This is compounded by dismal quality issues across the educational spectrum and then there is the hot potato of land, which needs to be acquired at market rate if the setting up of a new university campus is not to become a source of controversy and strife.

But assuming these hurdles can be overcome with enlightened handling, we don’t seem to know very much about quality in secondary or higher education. The IITs and IIMs are collaborations, but they are ridiculously short on seats and no amount of hiding behind the merit argument can actually justify the shocking shortage.

So, in the main, all we can provide is education that resembles the processing of herds through the rickety gates of higher learning, and that, too, for those who score in the nineties in their school board examination. Or those who get degrees by never going to college.

In this global age, what we have is clearly a much-degraded form of higher education that turns out graduates who cannot think or innovate. So, as we stand, more of the same will not meet the needs of our future.

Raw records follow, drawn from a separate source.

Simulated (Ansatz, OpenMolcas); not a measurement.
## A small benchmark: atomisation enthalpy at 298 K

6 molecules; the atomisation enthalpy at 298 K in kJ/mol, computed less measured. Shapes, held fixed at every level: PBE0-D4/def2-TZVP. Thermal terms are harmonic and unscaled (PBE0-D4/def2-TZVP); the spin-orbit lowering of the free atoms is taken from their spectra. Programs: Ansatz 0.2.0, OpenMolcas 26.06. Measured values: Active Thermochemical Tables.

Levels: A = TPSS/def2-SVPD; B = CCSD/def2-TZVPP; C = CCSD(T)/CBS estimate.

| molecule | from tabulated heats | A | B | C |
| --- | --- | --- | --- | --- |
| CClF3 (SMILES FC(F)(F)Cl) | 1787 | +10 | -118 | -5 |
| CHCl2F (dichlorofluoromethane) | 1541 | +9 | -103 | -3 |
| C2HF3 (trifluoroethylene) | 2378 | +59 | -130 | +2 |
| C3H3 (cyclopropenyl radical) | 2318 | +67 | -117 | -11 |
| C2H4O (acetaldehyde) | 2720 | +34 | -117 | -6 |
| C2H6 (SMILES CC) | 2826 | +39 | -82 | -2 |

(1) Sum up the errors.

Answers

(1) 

And education reform is, after all, just one of the 10 issues that Goldman Sachs has outlined. But judging from our track record, it may be necessary, and practical, to import quality in the form of good foreign universities encouraged to open branches in this country on a FDI basis.

This may also help us meet a part of the National Knowledge Commission’s target by 2016 in a qualitative manner. At present, not even one Indian university features even in the ‘Global 300’! China has six universities that feature in the list of top 300, and all of them are collaborations with Western universities.

Indeed, despite our shortcomings, we have much to thank Goldman Sachs for. It is because it was a Goldman Sachs economist of Irish extraction, Mr Jim O’Neill, who coined the term ‘BRIC’ in 2001. Suddenly India was included alongside Brazil, Russia and China as the shape of the future power structure. This has, over the last eight years, changed the perception of India’s potential.

Gradually the term has gained traction and though very different in themselves, the BRIC countries have decided to pull together of late. There is even a new hotline being put in place between India and China at the highest levels of Government.

Earlier this month, BRIC was referred to, half in jest, as “The Gang of Four” by a commentator on the BBC as its leaders were photographed executing a four-way handshake at Yekaterinburg in Russia. The BBC commentator may have inadvertently upped the ante because BRIC discussed some weighty matters at the Yekaterinburg Summit on June 15-16 without waiting for permission from, or participation by, the West.

Matters such as BRIC ambitions on developing an alternative global reserve currency beyond the US dollar came up for discussion. After all, China has lent the US over $1 trillion and is very concerned about the declining value of the US currency. India, Russia and Brazil have also parked some of their dollar holdings in US treasuries, and are also worried, if not to the same extent.

BRIC also wants a greater say in the disbursement of global development funds via the IMF and the World Bank, to reflect the shifting balance of power.

And perhaps, there was some unintended symbolism at work beyond the ‘gang’ remark, because these deliberations took place at Yekaterinburg. And it was Yekaterinburg too that saw the end of one era and the consolidation of another. For it was there that Tsar Nicholas II and his entire family were executed by the Bolsheviks on the night of July 16, 1918.

Contemporary symbolism was equally evident not just because of BRIC piggybacking on the Shanghai Cooperation Organisation Summit at Yekaterinburg. The SCO even gave President Mahmoud Ahmadinejad of Iran, fresh from a controversial election victory, a forum to fire a vituperous, if predictable, broadside against the US and ‘Western imperialism’.

These are still early days for big ticket Indian reform, even though it has been nearly 20 years since 1991. But even at our slow pace, the world has seen us implement a large part of the Golden Quadrilateral roads project, and surge on to an impressive telecom revolution. They, on their part, don’t think we will fail to reform our education systems as well. What we probably need is a booster dose of self confidence and policy dynamism of our own, to get it going.